A Short History of Liverpool Stadium
Liverpool
Stadium staged many of the city’s best gigs during the 1970s, running
the gamut from avant garde, prog, hard rock and the beginnings of punk.
Despite this, its pivotal role in Liverpool’s music past is overlooked.
celebrates the venue’s place in the city’s musical history.
While Mathew Street is understandably venerated, drawing thousands of
visitors each year to The Cavern to soak up The Beatles’ history,
and Eric’s on the same street has achieved legendary status, a huge
part of Liverpool’s musical past formerly situated a quarter of
a mile away is seriously neglected.
The Liverpool Boxing Stadium (to give it its full title) was the premier
live music venue in the city for almost all of the 1970s. Considering
the illustrious roll-call of bands who played there, its dedicated fansite
describes the place as "One of the forgotten rock venues".
Demolished in the mid 1980s, The Stadium has a permanent exhibit in The
Liverpool Life Museum, dedicated to its sporting heritage, with scores
of handbills, photographs and newspaper cuttings of legendary pugilists
including Liverpool’s very own light heavyweight world champion
John Conteh in action.
Despite the wealth of material that could fill a similar space for the
venue’s musical history, this part of the Stadium’s past is
woefully under-represented. The venue is passed over in several histories
of Liverpool music, possibly due to a lack of local bands who formed and
played at the venue, unlike The Cavern and Eric’s.
Like The Cavern that preceded it, Eric’s that followed and on to
The Zanzibar a decade ago and The Kazimier in the present day, people
who attended The Stadium had an emotional attachment to the place that
went beyond going to ‘just another venue.’
Aside from superb fansites
and Facebook group Stadium Daze, there is scarcely any account of the
venue’s musical history, even though concerts being held at a rate
of one a week for much of the 1970s.
Where the Stadium stood, alongside the far end of Exchange Station in
a district of the city once covered with warehouses, the space is now
entirely occupied by a vast steel and glass construction that houses dozens
of offices. Built on the site of the huge ornate St. Paul’s Church,
between Pall Mall and Old Hall St, The Stadium was the world’s first
(and to date only) purpose-built Boxing Stadium. Designed by architect
Kenmure Kinna, the building cost £30,000 (way over a million in
today’s money) and was opened on 20th October 1932.
Boxing
was a hugely popular sport in Liverpool, with many of the most revered
fighters drawn from immigrant backgrounds, especially the city’s
Italian community based in ‘Little Italy’, where John Moores’

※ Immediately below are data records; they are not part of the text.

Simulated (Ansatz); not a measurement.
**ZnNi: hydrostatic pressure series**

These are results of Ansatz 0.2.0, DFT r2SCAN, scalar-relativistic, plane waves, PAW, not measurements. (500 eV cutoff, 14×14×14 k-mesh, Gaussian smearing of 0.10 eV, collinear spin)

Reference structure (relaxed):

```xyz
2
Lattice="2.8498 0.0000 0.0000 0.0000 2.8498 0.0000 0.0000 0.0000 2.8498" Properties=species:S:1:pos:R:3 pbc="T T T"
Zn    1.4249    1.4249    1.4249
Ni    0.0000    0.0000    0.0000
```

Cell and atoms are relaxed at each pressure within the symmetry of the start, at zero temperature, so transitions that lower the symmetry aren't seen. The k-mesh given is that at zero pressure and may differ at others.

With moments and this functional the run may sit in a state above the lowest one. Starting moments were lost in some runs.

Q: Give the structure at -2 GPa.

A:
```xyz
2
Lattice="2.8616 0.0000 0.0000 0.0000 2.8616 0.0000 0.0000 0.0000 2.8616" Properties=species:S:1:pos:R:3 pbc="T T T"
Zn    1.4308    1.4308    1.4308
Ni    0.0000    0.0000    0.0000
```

Byrom Street campus now stands.
While the new stadium catered for boxing and later wrestling, political
rallies were also held there. Winston Churchill chose the venue as the
first stop on the Conservatives’ election campaign in 1951 and the
all-seated hall was used for scores of political hustings and union meetings
well into the 1980s. Both privately-owned companies such as the vast Ford
Motor Works in Garston regularly held union meetings at the venue along
with public sector workers in the Civil Service.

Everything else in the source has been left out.